Review: Wages of Rebellion: The Moral Imperative of Revolt

Wages of Rebellion: The Moral Imperative of Revolt
Wages of Rebellion: The Moral Imperative of Revolt by Chris Hedges

My rating: 5 of 5 stars

Book #42 for 2016
Read Harder Challenge Task: Read a book about politics, in your country or another
OFB Summer Bingo Square: A book you heard about on the radio

I had been planning to review this after the election, but the more I think about it, the more important I feel it is to state my opinions before it’s too late. Not that anybody really cares about my opinions on economics and politics, but still, there are big changes on the horizon, and I don’t want to be one of those who stand silently by while the world goes completely to shit.

Because that’s what is happening, I’m pretty sure of it. Hedges gets called “alarmist” and “hyperbolic” a lot, and I have tried to read this book through that lens, but I have to say that I think he is spot-on in his assessments as well as his clear disappointment in this nation’s populace, with its ability to distract itself so easily from issues that really matter in a very real sense. He is absolutely right that revolution is not part of our intellectual history. It’s something I have been struggling with in my research of the 18th and 19th centuries, so I was glad for him to articulate that so clearly for me, that we went straight from a monarchy to an oligarchy and have been kidding ourselves ever since.

This book deals with the wage-slavery we are seeing as a result of the current corporatocracy, but it goes so much broader and deeper than that. We have now reached the point of no return on so many levels, and at the risk of sounding like an anarchist (which I am SO not), I contend that the United States of America is an idea that had its chance. It had its day in the sun, and now it is going to fall — very noisily, very messily, and very painfully. And not just for us. We’re taking a lot of innocent bystanders with us. Hedges wrote this before Trump’s POTUS candidacy, but he predicted the demagogue’s ascendancy perfectly. He anticipated the racial and environmental battles with eerie prescience. And he pointed out (not by name, of course) that it would take a Bernie Sanders to inspire us to revolution.

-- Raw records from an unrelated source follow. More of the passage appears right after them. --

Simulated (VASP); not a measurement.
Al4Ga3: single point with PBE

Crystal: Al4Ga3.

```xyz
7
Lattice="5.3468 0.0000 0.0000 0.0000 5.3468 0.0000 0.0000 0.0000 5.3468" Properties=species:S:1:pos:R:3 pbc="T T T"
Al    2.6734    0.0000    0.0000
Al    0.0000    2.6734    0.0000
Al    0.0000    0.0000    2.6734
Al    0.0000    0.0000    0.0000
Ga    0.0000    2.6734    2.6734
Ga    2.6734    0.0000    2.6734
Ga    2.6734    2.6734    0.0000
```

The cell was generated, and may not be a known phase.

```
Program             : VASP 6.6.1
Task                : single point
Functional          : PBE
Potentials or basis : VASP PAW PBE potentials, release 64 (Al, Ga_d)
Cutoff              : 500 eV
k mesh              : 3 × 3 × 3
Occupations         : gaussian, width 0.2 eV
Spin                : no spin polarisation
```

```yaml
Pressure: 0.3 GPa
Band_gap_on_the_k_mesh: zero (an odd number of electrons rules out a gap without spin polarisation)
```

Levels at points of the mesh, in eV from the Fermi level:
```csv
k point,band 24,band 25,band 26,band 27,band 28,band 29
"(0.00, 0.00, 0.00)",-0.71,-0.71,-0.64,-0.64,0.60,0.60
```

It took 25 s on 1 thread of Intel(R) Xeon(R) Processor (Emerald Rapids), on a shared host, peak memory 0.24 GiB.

And then, everything started going to shit. We had our Bernie Sanders. And then, suddenly, we didn’t. I try to convince myself that Bernie’s popularity and his willingness to bring socialism to the table, that he’s taking the fight back to Congress, that this all means that we aren’t doomed as a nation. But I just don’t know.

This book forced me to ask myself how much of a rebel I am. And I’m sad to report that the answer is “not very.” Part of me would like to see this country dismantled so we can start from scratch. It’s this mode of thinking, in fact, that got me Fs in Administrative Law in grad school two semesters in a row. But part of me is too complacent, too firmly ensconced in my white-privileged, middle-class existence to take those risks. That I worry about what would happen to the disenfranchised if we were to have a full-on revolution — does that make me a thoughtful ally? Or does it make me a privileged asshole who’s really good at justifying my cowardice?

I need to remind myself that Thomas Paine is evidently my historical soulmate. And I need to study him and his world. I need to dig deeper than the PC soundbites we got in school. I think that’s one thing that this book got me good and pissed-off about: public school propaganda. (And any private school I could have attended would have been so much worse!) So much of the history recounted in this book was never even mentioned, and what was mentioned was presented as a) anomalous, and b) ancient history. There was no sense that we were still on the continuum that has stolen so much from so many.

But what can I do? I am not Thomas Paine. I am not running for political office (and wouldn’t stand a chance of winning if I were). I don’t even have money to put towards causes. But I am a writer. Genre stuff, to be sure, but who says it cannot be of literary and social merit? So I am signing on as one of the dreaded Social Justice Warriors.